Hardware store chain sells branches: Obi forestalls expropriation in Russia

Status: 04/13/2022 5:10 p.m

The Tengelmann Group is giving up the entire Russian business of its DIY store subsidiary Obi. The company is giving away the 27 branches in the country to a Russian investor – apparently also out of concern about impending expropriation.

The family group Tengelmann has ended the Russian business of its DIY chain Obi with a hard cut. The entire Russian subsidiary with its 27 hardware stores and 4,900 employees in the country will be handed over to an investor – without Tengelmann receiving any money for this.

All legal entities in Russia were transferred to an investor without payment of the purchase price, the hardware store chain announced today. The company has apparently forestalled an impending expropriation in the country. The name of the investor was not mentioned. The competent authorities still have to agree to the sale of the markets, it said. The only condition is that the Obi brand may no longer be used in Russia in the future.

Resistance from Russian managers

Tengelmann boss Christian Haub said in an interview with “Manager Magazin” three weeks ago that he was expecting expropriation in Russia – and that the branches there would have to be written off. For “moral reasons,” he said, he could not imagine continuing to do business in Russia and thereby indirectly supporting the regime there financially.

The German leadership had already decided in mid-March to close the Obi hardware stores in Russia. But Russian managers simply reopened them. The German Obi management then separated the tills from the servers. The Russian newspaper “Wedemosti” spoke of a “severe conflict between the Russian Obi leadership and the German majority shareholder”.
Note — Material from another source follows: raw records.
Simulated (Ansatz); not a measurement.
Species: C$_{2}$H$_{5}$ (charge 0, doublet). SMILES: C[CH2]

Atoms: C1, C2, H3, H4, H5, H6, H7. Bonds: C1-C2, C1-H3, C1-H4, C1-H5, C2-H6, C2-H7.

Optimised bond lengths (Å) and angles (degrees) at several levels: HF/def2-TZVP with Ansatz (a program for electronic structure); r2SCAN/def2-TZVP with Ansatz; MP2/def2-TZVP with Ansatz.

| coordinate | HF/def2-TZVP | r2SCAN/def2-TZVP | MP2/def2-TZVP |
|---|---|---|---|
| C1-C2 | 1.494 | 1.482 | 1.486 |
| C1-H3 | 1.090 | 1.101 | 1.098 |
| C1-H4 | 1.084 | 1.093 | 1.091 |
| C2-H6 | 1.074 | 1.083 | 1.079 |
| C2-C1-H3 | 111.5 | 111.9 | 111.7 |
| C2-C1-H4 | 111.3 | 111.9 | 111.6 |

French chain Leroy-Merlin sticks to Russia

Numerous Western companies have already given up their business in the country – or cut back sharply – because of Russia’s war of aggression against Ukraine. In the hardware store sector, French competitor Leroy Merlin is holding on to the Russian market, unlike Obi. Closing the markets would open the way for confiscation and put money in Russia’s coffers, said the Mulliez family, which owns 85 percent of Leroy Merlin’s holding company. One cannot punish the Russian collaborators for a war they did not decide.

Leroy Merlin is therefore criticized. There are calls for a boycott of the hardware store chain on social networks. “Leroy Merlin is the first company in the world to fund the bombing of its own businesses and the killing of its own employees,” Ukraine’s Defense Ministry tweeted.